America has had two businessman-presidents. The first was Herbert Hoover, former mining engineer who became a watchword for ineffective leadership during the Great Depression. The second was Donald Trump, real-estate impresario who was impeached twice and indicted four times, so far.
Business leadership does not translate well to political leadership. Business chief executives can fire unsatisfactory subordinates; presidents have to put up with troublesome members of Congress and disappointing justices of the Supreme Court. Business bosses have a metric, the bottom line, for judging their performance; in politics there is no bottom line, just the vaguer measure of popularity we call elections.
Yet if business is not a promising recruiting ground for the top of the political system, its ethos and approach could improve our collective political performance at the bottom. The besetting sin of our politics these past few decades is its tendency to moralize issues. Since the 1990s, when the sifting from the civil rights revolution of the 1960s was completed, leaving the Republicans entirely conservative and the Democrats entirely liberal, each party has been driven by its most moralistic element. Primary voters, the most zealous bloc in each party, have been energized by claims that the other side isn't simply wrong but evil. Candidates respond to these cues, and politics becomes a Manichean battleground. Compromise is seen as consorting with the devil.
The beauty of business, by contrast, is that it is treated like, well, business. When I walk into a store, I don't act as though the proprietor and I are enemies. I don't think that if I pay the price he asks for his goods, I'm a moral failure. If I decide to sell my house, I assess what the market will bear and adjust my expectations accordingly. I don't say, This house means X much to me, and anyone who offers me less is a bad person.
Business is based on positive-sum transactions. I buy a car for $30,000 because the car is worth more to me at the moment than the $30,000. The car dealer sells me the car because the $30,000 is worth more to her at the moment than the car is. We both come out ahead. I would have preferred to pay less than $30,000, and the dealer would have preferred to receive more than $30,000, but the compromise we reach is one we both can live with.
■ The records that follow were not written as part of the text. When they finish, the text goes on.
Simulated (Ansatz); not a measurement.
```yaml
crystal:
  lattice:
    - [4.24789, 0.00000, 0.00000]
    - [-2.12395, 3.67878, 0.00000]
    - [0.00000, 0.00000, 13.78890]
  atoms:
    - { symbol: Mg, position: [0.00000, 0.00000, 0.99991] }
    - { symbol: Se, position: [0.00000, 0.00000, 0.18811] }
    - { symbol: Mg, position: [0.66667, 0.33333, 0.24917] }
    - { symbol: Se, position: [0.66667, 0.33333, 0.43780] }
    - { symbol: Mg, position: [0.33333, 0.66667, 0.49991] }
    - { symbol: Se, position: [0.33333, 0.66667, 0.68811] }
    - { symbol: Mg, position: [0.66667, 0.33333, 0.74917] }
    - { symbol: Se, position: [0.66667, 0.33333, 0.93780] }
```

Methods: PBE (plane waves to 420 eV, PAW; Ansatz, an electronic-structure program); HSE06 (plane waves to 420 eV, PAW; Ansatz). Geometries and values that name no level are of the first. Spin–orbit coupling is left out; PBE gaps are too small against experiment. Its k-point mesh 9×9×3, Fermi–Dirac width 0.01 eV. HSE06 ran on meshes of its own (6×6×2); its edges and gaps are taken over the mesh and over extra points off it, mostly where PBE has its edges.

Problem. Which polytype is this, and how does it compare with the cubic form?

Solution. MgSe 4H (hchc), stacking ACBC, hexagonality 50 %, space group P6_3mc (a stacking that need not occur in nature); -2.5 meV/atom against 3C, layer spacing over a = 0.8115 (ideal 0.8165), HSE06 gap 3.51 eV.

Politics should be this way. Republicans don't like our current immigration system. Neither do Democrats. Both believe it can be improved. But our moralistic politics makes it impossible for either side to accept less than its optimal solution. A Republican who agrees to a compromise can expect to be outflanked on the right in the next primary. A Democratic compromiser will be primaried from the left. And because most congressional districts are safe for one party or the other, the primary elections are where the real decisions are made.
The substance of politics affects the material world. I pay higher or lower taxes. The streets get paved sooner or later. Social Security payments keep up with inflation or they don't.
The theater of politics is where the moralistic drama takes place. There's a substantial subset of the American population that revels in political drama. These are the fans of Fox News and MSNBC. They get their moral fix with their morning coffee or their evening cocktail.
The country would be better off if we paid more attention to the material aspect of politics and left the theatrics to the junkies. In political terms, it would be good business.
Perhaps we have a certain innate hunger for tribalism. It used to be that religious, racial, cultural, and sectional differences satisfied that hunger, insofar as we were socially permitted to speak ill of other religions, races, cultures, or parts of the country. Now that we have forbidden religion, race, and culture (at least) as subjects for at least overt tribalism (a good thing!), we seem to be stuck with politics. It is now socially acceptable to say that you are evil if you believe the things many (say) Republicans believe, and totally unacceptable to say you are evil if you believe the things that many (say) Catholics believe. That would have been incredibly weird at any time prior to about 1955, but this is where we are.
Perhaps, if we are lucky, we can focus our need for tribalism on something fairly benign, like college sports (OU sucks!). Even that, however, is difficult, what with the promiscuous use of the transfer portal....
Thank you, thank you for the keen insights and the elegant manner in which you explain them. I can only hope that it begins to make a dent in our collective madness.